Toolset for mastering tnsnames.ora
Important
At the moment tnsmaster
is in the development phase. Not all features are
working. But be encouraged to participate!
tnsmaster
's goal is to be the Swiss army knife for creating and maintaining
tnsname.ora
files.
- Syntax verification
- check for correct syntax before rollout
- Semantic verification assistance
- create and extract easy-to-test components that let you connect easily to each service node (Dataguard, RAC) directly
- Apply different styles to existing
tnsnames.ora
- consistent upper/lower cases of keywords or values
- neat indentation
- transform entries to one line per alias or alias list for easy scripting and copy/pasting to application server configurations
- Apply different styles to existing
To format a tnsnames.ora file with default settings:
python3 formatter.py path/to/tnsnames.ora
A neat indented tnsnnames.ora will be printed to stdout.

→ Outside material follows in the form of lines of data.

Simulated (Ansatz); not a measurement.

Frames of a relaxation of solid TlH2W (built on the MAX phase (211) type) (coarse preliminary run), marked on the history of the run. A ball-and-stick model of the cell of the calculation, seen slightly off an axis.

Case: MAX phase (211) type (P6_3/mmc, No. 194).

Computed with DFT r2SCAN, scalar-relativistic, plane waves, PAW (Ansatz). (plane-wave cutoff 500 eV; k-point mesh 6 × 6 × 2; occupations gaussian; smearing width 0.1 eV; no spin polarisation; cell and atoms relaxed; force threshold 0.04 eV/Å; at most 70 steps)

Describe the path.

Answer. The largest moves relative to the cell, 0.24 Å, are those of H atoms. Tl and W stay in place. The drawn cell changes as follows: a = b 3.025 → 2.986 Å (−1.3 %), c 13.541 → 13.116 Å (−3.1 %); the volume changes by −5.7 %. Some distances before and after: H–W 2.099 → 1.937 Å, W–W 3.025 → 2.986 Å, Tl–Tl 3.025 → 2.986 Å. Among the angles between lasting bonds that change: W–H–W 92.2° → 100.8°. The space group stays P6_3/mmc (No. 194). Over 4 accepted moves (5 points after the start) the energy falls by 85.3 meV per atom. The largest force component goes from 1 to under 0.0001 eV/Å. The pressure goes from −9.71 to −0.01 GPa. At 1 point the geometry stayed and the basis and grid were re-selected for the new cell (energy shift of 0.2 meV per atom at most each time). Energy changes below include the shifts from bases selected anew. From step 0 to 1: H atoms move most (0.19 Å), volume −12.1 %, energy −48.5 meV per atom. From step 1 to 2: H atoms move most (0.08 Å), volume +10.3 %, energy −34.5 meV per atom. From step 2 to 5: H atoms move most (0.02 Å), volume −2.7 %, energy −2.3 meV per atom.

To extract all aliases from a tnsnames.ora:
python3 aliases.py path/to/tnsnames.ora
All aliases will be printed to stdout.
Consider this address list of a tnsnames.ora file:
... (load_balance=yes) (address_list= (address=(protocol=tcp)(host=host1.domain.foo)(port=1522)) (address=(protocol=tcp)(host=host2.domain.foo)(port=1524)) (address=(protocol=tcp)(host=host3.someotherdomain.foo)(port=1522)) (address=(protocol=tcp)(host=host1.someotherdomain.foo)(port=9210)) (address=(protocol=tcp)(host=host2.farawaydomain.foo)(port=1522)) ) ...
It is hard to test if all connections are correct and the destination can be
reached, because the client will choose an address randomly. tnsmaster
will
create a single tnsnames file for each address. You can now connect to this
specific destination and test if it is reachable.